There is a photo of Eugene Ysaÿe where he looks at his violin, face to face, as though asking it: “what are you and what do you want with me?” This image, telling of the love affair between the performer and his instrument, has always stuck with me. Indeed, the question with playing is always: how can you play the violin, so it doesn’t play you?
A few months ago, I was looking for a book on playing the violin written by a famous violinist. Surprisingly, I realized that there weren’t really any. Maybe musicians don’t like to write as much as play, but I was lucky to find a century-old book online. “Violin Mastery” (1919), a collection of interviews with famous violinists, was a strange step into the mythical age of Ysaÿe, Kreisler and Heifetz. One hundred years later these masters give surprisingly fresh answers to the challenges of playing and art.
After playing for two years, I’m at the point where I can attempt a lot of music but fall short of realizing it exactly. You might think that the advice of these masters would be to play more and more scales, but this is curiously not the case. One of the elements of playing that all these famed musicians agree on is the importance of interpretation over technical ability and that a violinist should be a well-rounded individual. As Ysaÿe explained: “[the violinist] must be a violinist, a thinker, a poet, a human being, he must have known hope, love, passion and despair, he must have run the gamut of the emotions in order to express them all in his playing.”
I think this is more intuitive than it sounds. I had been living and growing with the music I love for years before I played any of it on the violin. Bach, Beethoven and Glass are saturated with the memories of my life. Now that I’m at a place to, again, attempt their works I feel that I can create something unique and that I have a deep personal investment in their music.

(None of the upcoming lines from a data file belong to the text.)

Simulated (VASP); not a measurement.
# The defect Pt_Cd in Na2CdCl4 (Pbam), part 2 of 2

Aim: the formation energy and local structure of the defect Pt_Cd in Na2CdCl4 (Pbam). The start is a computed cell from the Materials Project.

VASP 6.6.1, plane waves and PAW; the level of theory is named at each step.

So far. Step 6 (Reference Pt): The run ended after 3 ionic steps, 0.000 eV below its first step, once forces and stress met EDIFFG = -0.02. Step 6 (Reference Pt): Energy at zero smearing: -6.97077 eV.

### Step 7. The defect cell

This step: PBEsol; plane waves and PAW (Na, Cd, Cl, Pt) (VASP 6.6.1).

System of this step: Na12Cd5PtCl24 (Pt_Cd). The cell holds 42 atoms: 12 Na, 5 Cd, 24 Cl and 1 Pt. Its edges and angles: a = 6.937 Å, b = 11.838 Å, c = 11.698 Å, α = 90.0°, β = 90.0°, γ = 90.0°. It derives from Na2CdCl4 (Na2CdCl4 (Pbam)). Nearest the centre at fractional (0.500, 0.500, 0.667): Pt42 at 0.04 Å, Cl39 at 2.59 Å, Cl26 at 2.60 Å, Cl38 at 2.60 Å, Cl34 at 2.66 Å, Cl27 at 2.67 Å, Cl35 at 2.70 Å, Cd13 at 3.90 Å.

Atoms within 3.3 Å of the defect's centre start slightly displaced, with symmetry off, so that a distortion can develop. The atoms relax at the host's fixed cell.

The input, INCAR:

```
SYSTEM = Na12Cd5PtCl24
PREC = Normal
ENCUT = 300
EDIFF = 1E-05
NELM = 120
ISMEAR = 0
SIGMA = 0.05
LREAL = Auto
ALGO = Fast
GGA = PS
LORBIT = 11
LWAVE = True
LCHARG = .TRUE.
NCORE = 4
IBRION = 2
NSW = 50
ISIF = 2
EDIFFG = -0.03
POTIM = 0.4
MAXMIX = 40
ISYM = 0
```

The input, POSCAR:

Other advice I’ve gleaned from the masters is not to be afraid to compose as a musician. Fritz Kreisler said that when he began to compose and arrange music he wanted “to create a repertory” for himself, which would reflect his own personal understanding of the instrument. As musicians first and foremost, these violinists created some exceptional works which pay homage to the violin tradition. Ysaÿe’s "Six Sonatas" (1923) are less popular than those of their model, Bach, but they are still challenging and fresh today. “L’Aurore” from Sonata No. 5 is strikingly minimal, quiet and full of open space, looking forward into the 21st century. I still have far to go in this respect, but my many recordings of fragments lie in wait. I’m excited by their model to keep working!
The final message from the 20th century I received was, of course, the importance of work and commitment. The music theorist, Percy Goetschius, explained to Samuel Gardner: “I do not congratulate you on having talent. That is a gift. But I do congratulate you on being able to work hard!” “Violin mastery” is really waking up each day ready to recommit yourself to the beauty and struggle of music. Some unknown day you might suddenly stumble upon success — when you’re able to play for the world what was locked away inside.